Perry
(.275 member)
15/02/11 10:17 PM
Re: My 35.303 is Finally Finished

Daryl and mauserand9mm, thankyou for your discusion, very informative.

Well fella's you have exposed just how little I know about reloading and wildcats. I have experience reloading .357 and .44 mag in my Lever Rifles, thats it. I'm doing something right there as I'm up to 16 reloads with the .357 cases and they are showing zero signs of wear and tear.

I am aware of the case life issue's with the .303 British and only a basic knowledge of the stresses around forming cases. As for headspacing,chamber dimentions etc I am on a learning curve and continually cross referencing any info I read.

On thursday after work I am taking some fired cases and a dummy round back to the Gunsmith who put my Rifle together to talk further with him about my Rifle. He did tell me he headspaced the Rifle with a No Go Guage. The bolt is also tighter to close than your average SMLE and needs to be worked quite smartly to chamber a round that last 1/2" I feel this is due to the chamber being tighter back towards the Rim and not all to the cock on closing of the bolt if you get my meaning.

Trim too length of 2.188 remains unchanged on the once fired brass.

Unfired case measure .379/.380 case neck dia and .454 immediately in front of the rim and .399 / 400 immediately behind the shoulder

Fired cases measure .384 case neck dia and .449 immediately in front of the rim. I guess this explains the tight closing of the bolt. They measure .401 immediately behind the shoulder.

It's hard to be precise but mid case the taper appears to have expanded about .003 over unfired

These measurements are not as pronounced as I expected as the by the naked eye things appear to have changed more.

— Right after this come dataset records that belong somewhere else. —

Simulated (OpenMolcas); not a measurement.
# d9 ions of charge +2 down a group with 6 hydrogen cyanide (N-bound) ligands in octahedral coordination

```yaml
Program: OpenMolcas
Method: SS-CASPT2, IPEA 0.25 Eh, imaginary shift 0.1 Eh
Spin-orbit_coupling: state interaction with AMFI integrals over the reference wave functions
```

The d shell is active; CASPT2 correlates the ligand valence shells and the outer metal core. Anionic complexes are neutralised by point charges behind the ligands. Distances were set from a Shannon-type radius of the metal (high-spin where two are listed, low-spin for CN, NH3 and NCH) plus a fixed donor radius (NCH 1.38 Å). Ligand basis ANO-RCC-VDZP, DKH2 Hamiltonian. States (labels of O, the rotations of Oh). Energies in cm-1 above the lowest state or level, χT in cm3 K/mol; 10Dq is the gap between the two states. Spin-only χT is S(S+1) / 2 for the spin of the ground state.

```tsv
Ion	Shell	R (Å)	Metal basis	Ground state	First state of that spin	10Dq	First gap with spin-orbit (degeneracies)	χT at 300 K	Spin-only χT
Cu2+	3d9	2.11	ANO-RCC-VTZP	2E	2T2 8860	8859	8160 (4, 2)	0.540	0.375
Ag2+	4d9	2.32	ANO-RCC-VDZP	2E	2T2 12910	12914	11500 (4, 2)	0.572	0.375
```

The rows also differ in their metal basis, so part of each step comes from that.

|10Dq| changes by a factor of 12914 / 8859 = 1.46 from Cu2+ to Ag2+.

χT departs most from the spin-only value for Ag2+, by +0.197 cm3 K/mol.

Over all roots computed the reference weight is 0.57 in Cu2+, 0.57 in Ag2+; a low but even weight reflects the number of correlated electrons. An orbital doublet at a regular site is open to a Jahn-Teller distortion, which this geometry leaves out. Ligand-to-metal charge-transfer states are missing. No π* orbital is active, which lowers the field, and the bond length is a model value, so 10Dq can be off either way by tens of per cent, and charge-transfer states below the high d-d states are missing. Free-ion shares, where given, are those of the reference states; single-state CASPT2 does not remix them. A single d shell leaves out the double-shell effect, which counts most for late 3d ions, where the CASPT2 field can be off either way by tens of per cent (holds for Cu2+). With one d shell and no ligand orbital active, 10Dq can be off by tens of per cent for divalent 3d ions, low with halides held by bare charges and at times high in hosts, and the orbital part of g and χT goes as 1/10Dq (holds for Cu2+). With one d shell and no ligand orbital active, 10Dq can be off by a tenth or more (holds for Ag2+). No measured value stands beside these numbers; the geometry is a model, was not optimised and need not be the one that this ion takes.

Daryl or anyone else considering the above, some questions -

I have been informed that when necking the .303 case up to .375 the shoulder disappears on the .303 Brit and on some cases causes a larger than chamber bulge where the shoulder used to be due to the brass changing thickness in this area. Case reaming or turning sometimes being necessary.

Unrelated to the question but the 375.303 suffers poor feeding from the SMLE magazine. These 2 reasons are why I did not go with this calibre conversion - to keep things simpler and cheaper.

If I choose to follow the necking up advice that Daryl has suggested am I in danger of causing the brass thickening and the larger than chamber bulge even after I have resized back to .358 ?????

I am most definetly keen to achieve excellent case life and enjoying my introduction to Wildcats.